By Kevin Carr | September 23, 2002

The film begins with Jerico, the leader of a home-grown militia group called the Sons of the Minutemen, holed up in a shack as the place is stormed by the ATF. Waiting in the wings are Renshaw and Chaney, two police officers. Renshaw gets impatient when he hears in the distance the ATF getting wiped out by the fanatical Jerico.
After a tedious 20 minute shoot-out, Renshaw manages to collar Jerico and put him in jail. As Jerico awaits trail for a series of Oklahoma City-style bombings, we head home with Renshaw to his miserable home life. Waiting for him is his wife, who is wallowing in a depression about a baby they recently aborted.

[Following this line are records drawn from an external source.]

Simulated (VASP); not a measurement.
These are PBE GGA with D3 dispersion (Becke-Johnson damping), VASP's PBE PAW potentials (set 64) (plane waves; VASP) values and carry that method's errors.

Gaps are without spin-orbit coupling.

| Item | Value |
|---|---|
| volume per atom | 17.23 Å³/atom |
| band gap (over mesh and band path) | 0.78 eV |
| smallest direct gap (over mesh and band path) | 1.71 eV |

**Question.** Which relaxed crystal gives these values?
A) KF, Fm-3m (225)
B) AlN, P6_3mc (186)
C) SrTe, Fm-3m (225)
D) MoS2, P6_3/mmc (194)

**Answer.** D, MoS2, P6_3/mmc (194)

The Sons of the Minutemen take a hit out on Renshaw and his family, which causes him to run home and try to flee with his wife. However, she refuses to go and ends up killing herself with a gun Renshaw had taken from Jerico. This prompts Renshaw to exact the ultimate revenge on Jerico.
The story tries to juxtapose Renshaw and Jerico as two mortal enemies that have nothing to lose and eventually collide. However, Renshaw’s anger finds Jerico rather than is a result of anything Jerico has done to him. Indeed, Renshaw doesn’t appear to care about his ATF team that is slaughtered at Jerico’s hands. Rather, he somehow blames Jerico for the mess in his life and with his wife. This sets Jerico up as merely a strawman that Renshaw goes after, instead of being a formidable opponent – and in the end leaves no redemption for any character.
Shot on video, Lewis chose to present the movie in black and white. This is a choice that I’ve seen directors make, which is strange in the realm of video. Usually, black and white films are shot for money-saving reasons (see such famous examples as “Clerks” and “Pi”) or creepy aesthetic (see “Psycho” or “Ed Wood”), but shooting on video in black and white doesn’t make much sense. A horror movie, yes. But a run-and-gun action movie, no.
Other painful video “gives,” such as extreme blow-out and choppy slow motion, pull the movie down.
Director Mark Lewis loves the gunplay…a little too much. In movies, the audience can be very forgiving when the hero and bad guys fire more rounds than their guns should hold. We all remember the scene in “Raiders of the Lost Ark” when Indiana Jones kills about two dozen Nazis and Tibetan thugs with a six-shooter. And we’ve all seen the John Woo shoot-em-ups in which nobody ever reloads. In “Jerico Dies,” this is taken to a ludicrous level. In one scene, Jerico unloads a 9 mm pistol at least five times without putting in a new magazine. There are so many magical bullets in this film that the Warren Commission should investigate the production.
The best part of “Jerico Dies” is the tag line: “Guns. Violence. Foul Language. Bring the Kids.” Unfortunately, the rest of the feature doesn’t hold the same punch.